He did score once against Crystal Palace at Selhurst Park, just as every Wolves player will be aiming to do this Sunday afternoon.

It wasn’t for Wolves however, but for Queen’s Park Rangers, in a 3-0 win in early 1982 which would ultimately help his team to the equivalent of the Championship title, Wolves also securing promotion in second.

Hazell can’t specifically pinpoint the memory of that goal, but he can recall much of a 12-year career in the senior game, even if there was some of it which he might understandably prefer to forget.

And that is the many examples of racism and discrimination which Hazell, as a young black player making his way in the game, had to suffer.

The abusive chants from the fans. The belittling even from his own team-mates, and the discriminatory language which once prompted Hazell to come to blows. Not to mention the story, which he is now revealing for the first time, about how he needed to be removed from his accommodation whilst at Molineux because his landlady had been shunned by friends and neighbours for, ‘taking in a young black man’.

Hazell looks back and wonders if he should have said more at the time. Kicked up more of a fuss publicly. And yet, even though the efforts of him and other similar pioneers ultimately paved the way for so much progress – progress which is still ongoing – it almost feels wrong to spend part of our hour-long conversation talking about it.

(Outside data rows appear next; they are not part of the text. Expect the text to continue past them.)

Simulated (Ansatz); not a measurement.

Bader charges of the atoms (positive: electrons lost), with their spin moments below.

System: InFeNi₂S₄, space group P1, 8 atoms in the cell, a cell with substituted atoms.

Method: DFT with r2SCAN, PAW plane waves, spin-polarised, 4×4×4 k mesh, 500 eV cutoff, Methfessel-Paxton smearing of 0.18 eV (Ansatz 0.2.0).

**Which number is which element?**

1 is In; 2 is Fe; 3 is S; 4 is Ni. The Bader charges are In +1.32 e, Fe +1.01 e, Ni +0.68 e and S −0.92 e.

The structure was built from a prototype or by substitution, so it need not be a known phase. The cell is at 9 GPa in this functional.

Not because it isn’t important because clearly it remains massively important. And the issue of racism is one which still hasn’t gone away. But because ultimately Hazell was a footballer, and a very good and successful one at that. A footballer who, having been born in Jamaica before moving across to Birmingham just before the age of four, overcame substantial challenges in his formative years to go on and become a Wolves Player of the Season, a First Division title-winner and FA Cup runner-up with Queen’s Park Rangers and an England under-21 international.

Bob Hazell in his first Wolves spell

All of that is, in itself, a brilliant achievement and a brilliant story. Even before the selflessness of a post-football career which has featured working with young offenders in Birmingham alongside he and wife Joy giving a chance to so many young people in their long-serving role as foster carers.

Still, even now at the age of 64, Hazell has never taken anything for granted.

“Whenever I get asked for an autograph, I always think it’s going to be my last one,” he says with a laugh.

“Then I go to a QPR game, and the fans are all there asking me for autographs and pictures, and I’m overwhelmed to be honest.”

The deserved adulation that Hazell continues to receive is just reward for the dedication and hard work with which he launched his career from an early age.

A boyhood West Bromwich Albion fan, he describes himself as a ‘product of the English schools’ system’, keen at one stage to try and sign for the ‘Villa Boys’ youth team, but ending up representing the Dunlop Terriers team which produced so many professional players out of Birmingham.

Hazell’s defensive abilities were accompanied by a powerful presence - he looked far older than his teenage years – and several big clubs were already circling before he and his Dad went to visit Wolves for talks and a lookaround.

“They took us into a room and presented a contract which would be put away into a drawer until I was old enough to join properly,” he says.

“My Dad asked me there and then if I was going to sign it, but to be honest, it was the last thing I wanted to do as I was going around all these different clubs and receiving the superstar treatment every time!

“But, at the end of the day it was the best move I could have made, as the manager Bill McGarry looked after me and took a real interest in my progress.

“I also remember the one day, when I was maybe in fourth year of school, that I went along to the ground, and poked my head around the first team dressing room door, which young players really weren’t supposed to do.

“The Doog (Derek Dougan) spotted me, and shouted at me to come on in, and told me he knew who I was.

“Because of that, because he brought me in and sat me down in front of everyone, that meant I could go back to the dressing room again later on – the Doog had given me my pass!”

Hazell flourished within the youth set-up at Wolves and was a key part of the team which went all the way to the FA Youth Cup final in 1975/76, only to suffer the disappointment of a 5-0 defeat over two legs at the hands of Albion.

“The run to the final was enjoyable but those finals were horrible, the Albion really handed us our backsides,” is the brutal Hazell assessment.

His progress continued under the stewardship of Sammy Chung, and Hazell made his senior debut as an 18-year-old which, despite ending in a 4-0 defeat at Newcastle, only whetted the appetite for more.

“We lost the game, and I was disappointed, but I still came off the pitch beaming,” he recalls.

“I had made my debut.

“I can still remember being on the pitch, and Newcastle being on the attack with the roar of their crowd, and the more they roared the more I wanted to stand up to it.

“I felt like those roars were for me, I got lost in it, I grew in it, and I became a giant – it was an incredible feeling.”